September 21, 2010 Leave a comment

Last week I had the pleasure of attending the Sustainable Packaging Forum in Phoenix, Arizona. Over 300 people were in attendance representing some 270 companies to learn and share about the issues of sustainability in packaging. In a 2 day period 30 speakers presented information that was current and pertinent to the concerns of many in regards to the future of sustainability in packaging and the effects it has on our society and environment. The range was vast and the audience was thoroughly engaged.

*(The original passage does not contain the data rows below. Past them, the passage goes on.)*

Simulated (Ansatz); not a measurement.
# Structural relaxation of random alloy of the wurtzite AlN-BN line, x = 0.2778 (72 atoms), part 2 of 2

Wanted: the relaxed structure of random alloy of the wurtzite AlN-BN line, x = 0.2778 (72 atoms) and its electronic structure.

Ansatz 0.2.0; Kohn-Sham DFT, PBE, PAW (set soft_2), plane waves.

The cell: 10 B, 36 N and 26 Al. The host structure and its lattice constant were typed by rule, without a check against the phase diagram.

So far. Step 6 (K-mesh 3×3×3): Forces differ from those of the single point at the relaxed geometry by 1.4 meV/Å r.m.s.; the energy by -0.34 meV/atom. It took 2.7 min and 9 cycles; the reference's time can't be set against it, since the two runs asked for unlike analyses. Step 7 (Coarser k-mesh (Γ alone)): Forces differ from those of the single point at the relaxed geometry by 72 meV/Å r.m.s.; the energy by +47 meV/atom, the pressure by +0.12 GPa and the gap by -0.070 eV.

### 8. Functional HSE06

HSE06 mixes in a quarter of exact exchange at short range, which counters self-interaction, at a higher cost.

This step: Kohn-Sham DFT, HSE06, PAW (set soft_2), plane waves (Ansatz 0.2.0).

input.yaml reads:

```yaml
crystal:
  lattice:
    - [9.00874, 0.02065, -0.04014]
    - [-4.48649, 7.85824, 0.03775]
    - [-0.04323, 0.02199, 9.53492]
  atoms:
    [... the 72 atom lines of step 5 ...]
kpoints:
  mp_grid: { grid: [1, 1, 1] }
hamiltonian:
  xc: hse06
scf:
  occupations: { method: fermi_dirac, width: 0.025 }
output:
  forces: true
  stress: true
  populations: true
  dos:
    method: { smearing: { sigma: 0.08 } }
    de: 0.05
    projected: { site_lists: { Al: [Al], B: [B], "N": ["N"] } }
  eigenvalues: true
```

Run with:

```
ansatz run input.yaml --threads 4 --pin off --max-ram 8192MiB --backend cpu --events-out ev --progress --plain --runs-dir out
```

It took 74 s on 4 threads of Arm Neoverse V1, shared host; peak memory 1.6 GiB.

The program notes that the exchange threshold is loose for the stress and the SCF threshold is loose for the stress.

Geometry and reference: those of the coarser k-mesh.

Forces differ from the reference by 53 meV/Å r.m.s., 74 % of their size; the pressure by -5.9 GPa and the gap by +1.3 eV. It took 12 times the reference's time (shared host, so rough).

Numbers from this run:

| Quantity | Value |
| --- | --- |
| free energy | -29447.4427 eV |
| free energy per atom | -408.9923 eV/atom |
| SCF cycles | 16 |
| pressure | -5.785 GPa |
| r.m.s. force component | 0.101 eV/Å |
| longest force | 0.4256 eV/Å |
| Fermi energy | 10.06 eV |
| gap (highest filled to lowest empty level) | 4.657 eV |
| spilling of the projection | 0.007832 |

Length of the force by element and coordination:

During those 2 days I was able to snag 4 of the presenters to sit with me for brief interviews after their presentations. Posted here are those interviews and I want to thank the people involved for giving me the opportunity to ask them further questions about their concerns.

Interview #1

Ian Hanna
Director of Development
Forest Stewardship Council – US

Ian Hanna leads efforts to substantially increase the resources and capacity of the Forest Stewardship Council – US ( FSC-US)  at an economically challenging yet promising time, as FSC is experiencing unprecedented growth in the marketplace. Before joining FSC-US staff, Ian served as Director of Northwest Certified Forestry at Northwest Natural Resource Group (NNRG), a rural development non-profit, where he created programs for family woodlands certification. Prior to NNRG, Ian founded Windfall Lumber in Olympia, Wash., and he has worked for The Nature Conservancy of Washington, the Certified Forest Products Council, and the Certified Wood & Paper Association. He was also a member of the FSC-US Board of Directors from 2007-2009.

What is your biggest challenge at FSC?
In North America as a whole, supply of FSC-certified pulp and solid wood products has really hit a critical mass in the last couple years. There are over 130 million FSC-certified acres in North America. And with big new opportunities, such as the Canadian Boreal Forest Agreement specifying “FSC or better” for the bulk of Canadian forests, we expect this supply to continue growing. But in specific regions – like the Southeastern United States – it can be tough to find FSC-certified pulp suppliers. This is the biggest way the packaging industry can help: Ask your suppliers for FSC-certified corrugated and other packaging. Send a demand signal.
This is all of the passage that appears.